Is everyone safe and accounted for inside your facility? Are the correct skilled craftsmen, equipment, and materials needed to complete the planned work on-site? Do you have visibility into contractor spend, efficiency and compliance? Are crews spending time during their shifts waiting around for permits or safety inspectors?

Even tougher—how do you improve what you can’t measure?

To overcome these challenges, technology can help streamline legacy business processes, automate data collection and provide real-time visibility. Using technology to collaborate with contractors increases transparency and accountability—plus ensures accurate and timely payment for services rendered. This partnership leads to more efficient and safer operations, fewer conflicts and stronger relationships between owners and contractors.

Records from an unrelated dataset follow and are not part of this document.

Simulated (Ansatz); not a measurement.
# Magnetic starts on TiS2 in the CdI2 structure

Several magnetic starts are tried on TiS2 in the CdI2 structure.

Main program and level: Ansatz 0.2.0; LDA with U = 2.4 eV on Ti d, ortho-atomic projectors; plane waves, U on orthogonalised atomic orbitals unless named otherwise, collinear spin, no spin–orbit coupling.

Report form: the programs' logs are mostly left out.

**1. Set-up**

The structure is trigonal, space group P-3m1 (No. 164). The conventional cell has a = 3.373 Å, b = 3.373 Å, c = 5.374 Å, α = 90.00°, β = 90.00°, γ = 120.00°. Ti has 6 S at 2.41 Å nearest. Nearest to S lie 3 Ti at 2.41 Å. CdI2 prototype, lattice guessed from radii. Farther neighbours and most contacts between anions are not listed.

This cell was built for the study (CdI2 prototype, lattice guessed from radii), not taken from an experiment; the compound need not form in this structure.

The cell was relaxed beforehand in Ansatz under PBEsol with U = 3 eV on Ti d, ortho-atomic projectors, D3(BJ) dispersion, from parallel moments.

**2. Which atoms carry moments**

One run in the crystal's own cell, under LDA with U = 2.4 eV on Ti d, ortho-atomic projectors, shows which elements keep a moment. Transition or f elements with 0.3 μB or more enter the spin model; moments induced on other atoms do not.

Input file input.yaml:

If your goal is to build stronger owner-contractor relationships, only technology will provide the tools you need.

Capturing Data to Boost Your Productivity

Contractors want to safely complete the assigned jobs and get paid on time. Owners want visibility into worksite productivity. Achieving these goals in a manual environment is challenging because the process is time-consuming, lacks transparency, increases risk of errors, involves multiple data sources, and limits access to information. By the time information is collected and consolidated, it is too late.

With technology, you can provide a single shared source of truth for both owners and contractors. Real-time data provides visibility into worksite productivity and progress, ensuring everyone involved is on the same page. Resourcing issues such as the availability of skilled labor, equipment and materials on-site are identified early, allowing for proactive resolution. This helps to minimize delays and costly mistakes and ultimately increase productivity.

For example, here are some of the standard roadblocks causing lost time:

  • Contractors showing up when permits haven’t been pulled or they are delayed
  • Crew members not showing up for work, causing the other crew members to wait around
  • Crew members waiting for a safety inspection
  • Owners waiting for a force report or planned headcount vs actuals of who showed
  • Knowing where equipment is located

Today, many industrial companies are operating in the dark. Many decisions are made by management with very little data or insight into root issues. With technology, companies capture and view labor and equipment activity in real-time within designated productive and non-productive zones inside of the facility. This helps managers to identify bottlenecks and eliminate roadblocks proactively--instead of learning issues at the end of a shift. Managers not only gain visibility into these zones, but they can also identify the schedule and cost impact of delays and inefficiencies happening on site.

We all know understaffing is a big issue. In fact, 43% of manufacturers said they were understaffed for highly skilled positions in a 2022 IDC survey. Yet excess head count is also an issue.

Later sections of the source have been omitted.